Labour History Prizes 2021

Ferguson Prize: Best Article on an Interwar Topic/Theme

WINNER: Phoebe Kelloway, “Queensland Workers in 1928 Waterside Strike,” Labour History, no. 116 (May 2019)

JUDGES REPORT: “Phoebe Kelloway’s analysis brings a new perspective to the 1928 strike with its emphasis on Queensland workers and illuminates a significant labour event of the interwar period. In doing so it embodies the spirit and intent of the Ferguson prize.”

Bob Gollan Prize: Best Article by a Post-Graduate Student or Early-Career Academic

WINNER: Daniel Hannington-Pinto, “Australian Transnational Union Solidarity through Union-Building in Timor-Leste,” Labour History, no. 116 (May 2019)

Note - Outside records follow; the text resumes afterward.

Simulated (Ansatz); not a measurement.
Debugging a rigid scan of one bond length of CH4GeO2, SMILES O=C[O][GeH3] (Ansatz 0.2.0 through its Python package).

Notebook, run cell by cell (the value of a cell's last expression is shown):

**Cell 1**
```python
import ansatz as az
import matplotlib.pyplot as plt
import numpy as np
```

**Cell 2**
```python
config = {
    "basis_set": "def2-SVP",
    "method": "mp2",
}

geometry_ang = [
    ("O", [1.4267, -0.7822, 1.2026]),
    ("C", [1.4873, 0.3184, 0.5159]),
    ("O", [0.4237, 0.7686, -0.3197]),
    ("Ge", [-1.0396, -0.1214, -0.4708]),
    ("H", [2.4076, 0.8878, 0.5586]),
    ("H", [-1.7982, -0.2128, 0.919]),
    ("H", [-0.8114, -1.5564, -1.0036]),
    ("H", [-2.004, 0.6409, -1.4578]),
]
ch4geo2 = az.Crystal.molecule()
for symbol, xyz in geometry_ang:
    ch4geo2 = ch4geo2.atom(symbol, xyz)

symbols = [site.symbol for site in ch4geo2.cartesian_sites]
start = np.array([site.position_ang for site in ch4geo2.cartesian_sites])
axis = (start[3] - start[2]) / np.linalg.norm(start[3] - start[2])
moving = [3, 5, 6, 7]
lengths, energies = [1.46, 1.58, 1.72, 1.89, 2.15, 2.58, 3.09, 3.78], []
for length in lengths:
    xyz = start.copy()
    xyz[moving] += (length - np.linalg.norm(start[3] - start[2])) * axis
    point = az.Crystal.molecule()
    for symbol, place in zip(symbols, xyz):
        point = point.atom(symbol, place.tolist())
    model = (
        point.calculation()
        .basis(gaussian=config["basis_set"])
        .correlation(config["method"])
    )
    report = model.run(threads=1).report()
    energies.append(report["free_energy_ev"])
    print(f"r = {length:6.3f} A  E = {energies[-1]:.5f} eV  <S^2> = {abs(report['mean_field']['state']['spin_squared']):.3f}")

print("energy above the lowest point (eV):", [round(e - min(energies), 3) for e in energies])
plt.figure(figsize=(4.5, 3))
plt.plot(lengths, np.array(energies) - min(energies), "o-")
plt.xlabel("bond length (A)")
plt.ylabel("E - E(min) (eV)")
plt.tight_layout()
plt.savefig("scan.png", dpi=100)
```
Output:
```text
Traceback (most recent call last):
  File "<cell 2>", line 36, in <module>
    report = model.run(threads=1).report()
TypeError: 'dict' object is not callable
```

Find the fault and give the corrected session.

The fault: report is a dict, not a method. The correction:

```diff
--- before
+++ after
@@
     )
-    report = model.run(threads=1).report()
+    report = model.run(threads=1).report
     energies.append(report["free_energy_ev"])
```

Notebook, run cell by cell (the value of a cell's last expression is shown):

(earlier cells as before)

JUDGES REPORT: “Daniel Hannington-Pinto’s careful and thoughtful study of the role of Australian unionists in helping to build unionism in Timor-Leste is a very fine example of scholarship. It also demonstrates the way in which exploration of recent labour history can illuminate important aspects of regional and transnational industrial relations.”

Edna Ryan Prize: Best article in Women’s History

WINNER: Katherine Keirs, “Class, Gender and Cold War Politics: The Union of Australian Women and the Campaign for Equal Pay, 1950–66,” Labour History, no. 117 (November 2019)

JUDGES REPORT: “Katherine Keirs brings fresh insight to the issue of wage justice for women during the era of the Menzies government through a focus on the Union of Australian Women. In drawing out the UAW’s ability to keep equal pay on the agenda, Keirs contributes to broadening and deepening our knowledge of working-class women’s historical role and the obstacles they had to overcome.”

Phillip Deery awarding the Edna Ryan Prize to Katherine Keirs (photo by Judy Hughes)

GW Ford Award: Best Article on the Experience of Workers

WINNER: William Burns, “‘We Just Thought We Were Superhuman’: An Oral History of Noise and Piecework in Paisley’s Thread Mills,” Labour History, no. 119 (November 2020)

JUDGES REPORT: “William Burns employs an oral history method to recover the experience and viewpoint of women workers in Scotland’s thread mills. He examines their testimony to reveal debilitating and long-term health conditions induced by both the industrial processes and their own agency in seeking increased wages under a piecework system. He succeeds impressively in evoking a time and place through their stories.”

ASSLH/Unions NSW Prize in Labour History: Best Article Overall

WINNER: Naina Manjrekar, “‘Violent and Not Quite Modern?’: Lascars and Everyday Resistance Across the Sail-Steam Divide” Labour History, no. 116 (May 2019)

JUDGES REPORT: “Naina Manjrekar’s essay on Lascars working on both sailing and steam ships combines a sophisticated engagement with the extensive historiography of Indian seafarers with an innovative use of primary sources to present an original and persuausive argument. Her rigorous scholarship in this innovative interpretation of everyday workers’ resistance makes this a very fitting recipient of the ASSLH award.”